It's tough to measure "demand" as such. When people decide not to take as many trips because gas costs too much, we may see consumption stagnate or decline, but technically (in the economic sense) "demand" has remained the same or may even have grown. All we can objectively measure is consumption.

Perhaps you can do something with polls, asking people how much more they would drive if gas were cheaper, how much less if it were more expensive. I've occasionally seen polls like that here and there; oddly, they only ever ask the second question, about gas getting more expensive. And people always say the same thing, they won't drive any less.

I don't know if I believe these polls, because they are asking people about hypotheticals and their actual responses might be different if the situations became real. They may also represent a certain stubbornness or defiance or even manipulativeness when people insist that they won't drive less.

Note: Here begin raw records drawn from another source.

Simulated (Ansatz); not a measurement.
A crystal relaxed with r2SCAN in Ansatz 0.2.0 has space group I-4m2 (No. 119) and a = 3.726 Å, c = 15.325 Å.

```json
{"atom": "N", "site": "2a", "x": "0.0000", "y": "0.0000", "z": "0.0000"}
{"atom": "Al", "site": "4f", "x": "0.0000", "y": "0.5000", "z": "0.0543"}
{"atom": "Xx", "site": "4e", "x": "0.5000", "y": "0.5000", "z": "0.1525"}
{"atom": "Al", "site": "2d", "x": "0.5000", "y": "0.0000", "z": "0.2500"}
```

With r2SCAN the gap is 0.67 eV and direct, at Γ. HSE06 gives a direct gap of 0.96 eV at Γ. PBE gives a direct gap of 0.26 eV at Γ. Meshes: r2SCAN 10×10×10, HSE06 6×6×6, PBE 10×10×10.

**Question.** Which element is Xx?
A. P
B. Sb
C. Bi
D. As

I wonder if we would get more honest responses by asking if people would drive more if gas were cheaper. Suppose people are being manipulative, and trying to exaggerate the negative impact of higher prices, in order to rally political support for measures to keep prices low. Then they might similarly exaggerate the positive impact of lower prices, in order to gather support for measures to bring prices down. In that case they would claim to drive no less if prices rose, implying little elasticity, but to drive much more if prices fell, implying great elasticity. This would at least expose any such inconsistency and help us to evaluate the credibility of the answers, and also might give us a methodological tool: we could average the two results and perhaps get a better estimate of true elasticity of demand, giving insight into the shape of the demand curve.

if oil goes upto $100 a barrel?

http://www.alertnet.org/thenews/newsdesk/N24333447.htm

WASHINGTON, March 24 (Reuters) - If the price of crude oil ever jumps to $100 a barrel and sends gasoline costs soaring, you're better off living in New York City than just about anywhere else, according to a study released on Friday.

who pays for this research and why??

Interestingly, New Yorkers actually have just about the smallest environmental impact of any large group of Americans.

Why?  Because their "environmental footprint" is very small by American standards.

In sub/exurbia people occupy half an acre (or more) for a 2400 - 5000 sq ft house.  In NYC families occupy a fraction of the floor space and a TINY fraction of the land (thanks to building vertically).  In the 'urbs people have several cars per family and NEVER use mass transit (which typically isn't conveniently available anyway).  In NYC most people don't even own a vehicle and commute by foot and mass transit.

Why would this interest anyone?  If you are interested in the issue of peak oil, it should interest you:  New Yorker's can get by on much less energy than most Americans and a whole lot less oil energy.

The weakness of New York is Manhatten.  High rises take MUCH more energy per square foot than low rises (alhough not oil energy bye and large).

Brooklyn, Queens, Staten Island and even Bronx - good.  Manhatten - not so good.

BTW, preKatrina, the residents of The Big Easy were in a statistical tie with the residents of The Big Apple for fewest miles driven annually.